Using Operand Factorization to Compress DSP Programs

Ricardo Pannain      Paulo Centoducatte
Guido Arrujo

Relatório Técnico IC–99-12

Abril de 1999
Using Operand Factorization to Compress DSP Programs

Ricardo Pannain       Paulo Centoducatte       Guido Araújo

Abstract

We propose a method for compressing programs running on embedded DSPs. Program expression trees are decomposed into opcode and operand sequences called patterns. We show that DSP program patterns have exponential frequency distributions. Based on that, we encode patterns using a mix of variable-length and fixed-length code-words. A decompression engine is proposed, which converts patterns into uncompressed instruction sequences. The experimental results reveal an average compression ratio of 67% for typical DSP programs running on the TMS320C25 processor. This ratio includes an estimate of the size of the decompression engine.

1 Introduction

Embedded systems are computer systems designed to specific application domains. Because they are aimed at mass production, minimizing the final cost of such systems is a major design goal. As a consequence, embedded system designs are typically constrained by stringent area, power, and performance budgets. In order to reduce the total system cost, designers are integrating memories, microprocessor cores and ASIC modules into a single chip, a methodology known as System-On-a-Chip (SOC). Microprocessor cores are selected based on the target application. In areas that require intense arithmetic processing, as in telecommunications, Digital Signal Processors (DSPs) have been the processor of choice.

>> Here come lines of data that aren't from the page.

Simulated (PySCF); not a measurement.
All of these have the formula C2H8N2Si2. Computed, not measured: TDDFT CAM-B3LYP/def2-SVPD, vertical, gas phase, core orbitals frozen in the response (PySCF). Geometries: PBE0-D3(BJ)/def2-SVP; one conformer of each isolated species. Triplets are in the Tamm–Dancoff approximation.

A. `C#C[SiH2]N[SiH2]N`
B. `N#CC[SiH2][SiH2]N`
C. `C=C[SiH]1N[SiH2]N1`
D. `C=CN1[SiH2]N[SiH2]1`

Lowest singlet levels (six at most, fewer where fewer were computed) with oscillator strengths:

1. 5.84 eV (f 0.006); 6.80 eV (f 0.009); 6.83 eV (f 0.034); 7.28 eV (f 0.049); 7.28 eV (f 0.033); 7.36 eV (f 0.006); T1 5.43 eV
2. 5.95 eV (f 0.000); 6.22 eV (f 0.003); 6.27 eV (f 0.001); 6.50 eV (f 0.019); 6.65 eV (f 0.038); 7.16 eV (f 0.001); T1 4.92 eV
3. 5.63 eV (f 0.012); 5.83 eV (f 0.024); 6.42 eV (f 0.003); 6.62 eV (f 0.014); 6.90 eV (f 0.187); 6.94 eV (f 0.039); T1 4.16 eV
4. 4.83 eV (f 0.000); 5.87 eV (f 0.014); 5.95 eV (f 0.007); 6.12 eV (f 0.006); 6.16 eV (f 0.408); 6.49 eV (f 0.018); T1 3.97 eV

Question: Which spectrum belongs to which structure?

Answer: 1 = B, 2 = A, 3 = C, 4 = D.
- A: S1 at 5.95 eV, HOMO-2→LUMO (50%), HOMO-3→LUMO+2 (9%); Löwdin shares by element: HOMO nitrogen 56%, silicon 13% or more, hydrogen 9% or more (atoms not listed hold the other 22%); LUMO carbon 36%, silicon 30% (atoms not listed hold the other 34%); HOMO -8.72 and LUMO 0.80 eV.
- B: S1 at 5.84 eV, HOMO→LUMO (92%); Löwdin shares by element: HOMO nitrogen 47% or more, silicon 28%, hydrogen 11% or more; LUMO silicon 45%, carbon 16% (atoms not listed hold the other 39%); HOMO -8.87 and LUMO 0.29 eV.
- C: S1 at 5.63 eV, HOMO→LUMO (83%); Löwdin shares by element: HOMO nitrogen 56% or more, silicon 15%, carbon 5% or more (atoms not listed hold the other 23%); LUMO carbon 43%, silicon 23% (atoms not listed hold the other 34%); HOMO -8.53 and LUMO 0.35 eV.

A considerable part of the design effort of an embedded system is devoted to programming the embedded program. Due to performance constraints, this task is predominantly done in assembly. Programming and debugging embedded code is a hard and time-consuming task. With the increase in the size of applications, assembly programming has become unpractical and error-prone. Compilers like SPAM [Sud98], RECORD [Leu97], CodeSyn [PLMS94] and CHESS [LPK+95] have achieved some success in generating quality code from high-level language programs. Unfortunately, compilers can reduce the program size only to some extent. On the other hand, embedded programs are growing considerably large, to the point where the size of the program memory has become the largest share of the final die area (cost). A way to reduce program size is to compress its instructions, using a decompression engine to generate the original code during instruction fetch. This paper proposes a compression algorithm and a decompression engine targeted to DSPs. The experimental work reveals a 67% average compression ratio for a set of typical embedded programs running on the TMS320C25 processor [Tex90].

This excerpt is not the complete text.